Atlantic Richfield Company v. Usa Petroleum Company

Decision Date14 May 1990
Docket NumberNo. 88-1668,88-1668
Citation495 U.S. 328,110 S.Ct. 1884,109 L.Ed.2d 333
PartiesATLANTIC RICHFIELD COMPANY, Petitioner v. USA PETROLEUM COMPANY
CourtU.S. Supreme Court
Syllabus

Petitioner Atlantic Richfield Company (ARCO), an integrated oil company, increased its retail gasoline sales and market share by encouraging its dealers to match the prices of independents such as respondent USA Petroleum Company, which competes directly with the dealers at the retail level. When USA's sales dropped, it sued ARCO in the District Court, charging, inter alia, that the vertical, maximum-price-fixing scheme constituted a conspiracy in restraint of trade in violation of § 1 of the Sherman Act. The court granted summary judgment to ARCO, holding that USA could not satisfy the "antitrust injury" requirement for purposes of a private damages suit under § 4 of the Clayton Act because it was unable to show that ARCO's prices were predatory. The Court of Appeals reversed, holding that injuries resulting from vertical, nonpredatory, maximum-price-fixing agreements could constitute "antitrust injury." Reasoning that any form of price fixing contravenes Congress' intent that market forces alone determine what goods and services are offered, their prices, and whether particular sellers succeed or fail, the court concluded that USA had shown that its losses resulted from a disruption in the market caused by ARCO's price fixing.

Held:

1. Actionable "antitrust injury" is an injury of the type the antitrust laws were intended to prevent and that flows from that which makes defendants' acts unlawful. Injury, although causally related to an antitrust violation, will not qualify unless it is attributable to an anticompetitive aspect of the practice under scrutiny, since it is inimical to the antitrust laws to award damages for losses stemming from continued competition. Cargill, Inc. v. Monfort of Colorado, Inc., 479 U.S. 104, 109-110, 107 S.Ct. 484, 488-489, 93 L.Ed.2d 427. P. 334.

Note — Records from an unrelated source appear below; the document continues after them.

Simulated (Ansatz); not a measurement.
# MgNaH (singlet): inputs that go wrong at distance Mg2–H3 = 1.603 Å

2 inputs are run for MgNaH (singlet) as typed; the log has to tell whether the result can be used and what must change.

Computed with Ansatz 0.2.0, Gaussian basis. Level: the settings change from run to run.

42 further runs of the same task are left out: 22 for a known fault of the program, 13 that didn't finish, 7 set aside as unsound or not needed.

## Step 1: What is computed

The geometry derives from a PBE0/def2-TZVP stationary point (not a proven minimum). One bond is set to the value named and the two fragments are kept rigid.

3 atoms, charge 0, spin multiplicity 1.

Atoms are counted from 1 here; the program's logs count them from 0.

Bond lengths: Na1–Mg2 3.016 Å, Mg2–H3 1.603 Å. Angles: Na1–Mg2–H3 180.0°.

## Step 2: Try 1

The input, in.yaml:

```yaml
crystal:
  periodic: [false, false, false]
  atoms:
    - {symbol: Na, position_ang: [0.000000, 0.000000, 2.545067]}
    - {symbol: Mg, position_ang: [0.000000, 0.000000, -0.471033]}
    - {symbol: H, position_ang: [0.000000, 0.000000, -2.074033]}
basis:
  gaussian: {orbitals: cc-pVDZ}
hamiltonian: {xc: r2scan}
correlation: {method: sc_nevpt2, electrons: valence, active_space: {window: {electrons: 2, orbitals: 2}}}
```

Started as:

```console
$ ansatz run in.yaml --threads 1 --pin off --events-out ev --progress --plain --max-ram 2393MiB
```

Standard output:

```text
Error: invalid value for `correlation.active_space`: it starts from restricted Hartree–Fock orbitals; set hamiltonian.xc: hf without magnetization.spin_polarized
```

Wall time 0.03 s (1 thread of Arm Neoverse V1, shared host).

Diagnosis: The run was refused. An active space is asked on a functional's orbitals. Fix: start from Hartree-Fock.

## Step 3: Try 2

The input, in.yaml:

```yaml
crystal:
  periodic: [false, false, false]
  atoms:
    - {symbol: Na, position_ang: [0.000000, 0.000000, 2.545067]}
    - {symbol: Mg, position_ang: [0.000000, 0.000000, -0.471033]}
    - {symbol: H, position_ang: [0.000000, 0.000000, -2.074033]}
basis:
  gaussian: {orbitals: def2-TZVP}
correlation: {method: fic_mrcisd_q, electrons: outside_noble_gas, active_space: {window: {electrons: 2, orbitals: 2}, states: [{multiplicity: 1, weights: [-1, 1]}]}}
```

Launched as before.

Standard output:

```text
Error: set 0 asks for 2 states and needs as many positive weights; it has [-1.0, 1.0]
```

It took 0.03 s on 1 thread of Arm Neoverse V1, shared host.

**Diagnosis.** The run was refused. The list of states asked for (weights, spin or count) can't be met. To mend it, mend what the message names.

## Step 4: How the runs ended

2. A vertical, maximum-price-fixing conspiracy in violation of § 1 of the Sherman Act must result in predatory pricing to cause a competitor antitrust injury. Pp. 335-341.

(a) As a competitor, USA has not suffered "antitrust injury," since its losses do not flow from the harmful effects on dealers and consumers that rendered vertical, maximum price fixing per se illegal in Albrecht v. Herald Co., 390 U.S. 145, 88 S.Ct. 869, 19 L.Ed.2d 998. USA was benefited rather than harmed if ARCO's pricing policies restricted ARCO's sales to a few large dealers or prevented its dealers from offering services desired by consumers. Even if the maximum price agreement acquired all of the attributes of a minimum-price-fixing scheme, USA still would not have suffered antitrust injury, because higher ARCO prices would have worked to USA's advantage. Pp. 335-337.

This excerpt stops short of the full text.